See artikkel on trükitud:
https://www.eesti.ca/universal-human-rights-a-la-kremlin/article30932
Universal human rights à la Kremlin
07 Jan 2011 Laas Leivat
The Kremlin has had the penchant for generations – legitimizing repressive policies and actions through conceptual maneuvers. Just recently Dmitri Medvedev warned university students from India against the idea of a universal democracy.

“Every democracy in the world is unique, and attempts to create a universal democracy, which could be applied everywhere, is pointless,“ said Medvedev. He also cautioned western governments not to implement their democratic institutions in other countries.

Medvedev mentioned that citizens must have the right to criticize political systems, but not to bypass periods of historical development. “Attempts to jump ahead in time may end in tragedy.”

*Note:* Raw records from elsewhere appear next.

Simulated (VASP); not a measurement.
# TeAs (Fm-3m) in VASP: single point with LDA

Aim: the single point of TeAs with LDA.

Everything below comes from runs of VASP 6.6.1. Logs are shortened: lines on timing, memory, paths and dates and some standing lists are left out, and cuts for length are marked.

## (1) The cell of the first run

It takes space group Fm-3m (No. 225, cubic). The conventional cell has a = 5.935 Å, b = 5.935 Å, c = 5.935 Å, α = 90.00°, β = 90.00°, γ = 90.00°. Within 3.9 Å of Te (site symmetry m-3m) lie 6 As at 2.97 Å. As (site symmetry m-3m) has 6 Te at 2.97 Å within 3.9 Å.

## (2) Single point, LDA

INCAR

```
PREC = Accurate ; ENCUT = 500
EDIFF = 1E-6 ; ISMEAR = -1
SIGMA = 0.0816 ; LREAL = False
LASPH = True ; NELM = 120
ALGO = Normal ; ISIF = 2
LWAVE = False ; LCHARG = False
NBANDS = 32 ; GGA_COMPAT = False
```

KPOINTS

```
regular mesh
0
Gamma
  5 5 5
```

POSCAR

Opposing the concept of universal human rights is the notion of cultural relativism, which maintains that only local cultural traditions properly determine the existence and scope of civil and political rights enjoyed by individuals in a given society. It derives from the idea that all cultures are equally valid and that standards of judgment are internal to religious, political, legal and other traditions.

Cultural relativism stresses that values arise from particular social, cultural, economic and political conditions and vary widely between different communities. This stance lends itself perfectly to state leaders justifying and rationalizing repressive practices, policies which in essence, have no philosophical or cultural justification.

Medvedev’s position, something that Vladimir Putin has often reiterated, claims that Western ideas are not valid and their motives are in fact illegitimate. This harkens back to the Helsinki Accords follow-up conferences that tried to monitor and evaluate improvements in human rights advances, when Soviet delegates insisted that the West not stick their noses into the USSR’s “domestic affairs”. The Soviets had the self-righteous arrogance to dismiss Western attempts to expose gross human rights violations within the Soviet bloc. At the time it had been well established that human rights no longer remain only within the jurisdiction of a country’s internal policies.

The killings of Russian journalists during recent years now total into the hundreds. The half-hearted attempts to solve these cases betray an official unwillingness to reveal culprits and motives. The systematic suppression of any political opposition in Russia vividly bespeaks of continuing, autocratic one-party control.

The juxtaposition of universal values and cultural relativism within Russia was starkly illustrated in 2008 when the west commemorated the 60th anniversary of the adoption of the Universal Declaration of Human Rights. Russian reactionaries denounced it as aggressive colonialism, as another attempt to impose Western values on other cultures.

The ideology of the Russian political elite helps justify the rejection of international institutions and Western criticism of political developments in Russia. The Kremlin’s concept of “sovereign democracy” has invigorated the 19th century tsarist mantra of “Orthodoxy, autocracy and nationality”. Aleksandr Dugin, head of the Centre for Conservative Studies at Moscow State University states that the Russian understanding of rights and values more closely resembles Islamic tradition than Western liberalism. “We both reject specific aspects of secular, Western, European, individualistic conception of human rights.” The Kremlin’s ideologist Vladislav Surkov advocates for restricting the influence of international law, global economic bodies and Western opinion on Russian development. Indeed the Kremlin has made it difficult for Russians to take complaints to the European Court of Human Rights in Strasbourg.

By concealing repressive policies in the name of societal interest, Russia has an elegant defense against implementing human rights. It’s not important to the Kremlin that this is framed by the West in a negative light, because, they claim their policies are aptly suited to Russian society and derive legitimacy from history. But Russian human rights activists still insist that the West must keep up the persistence and determination necessary to affect real change.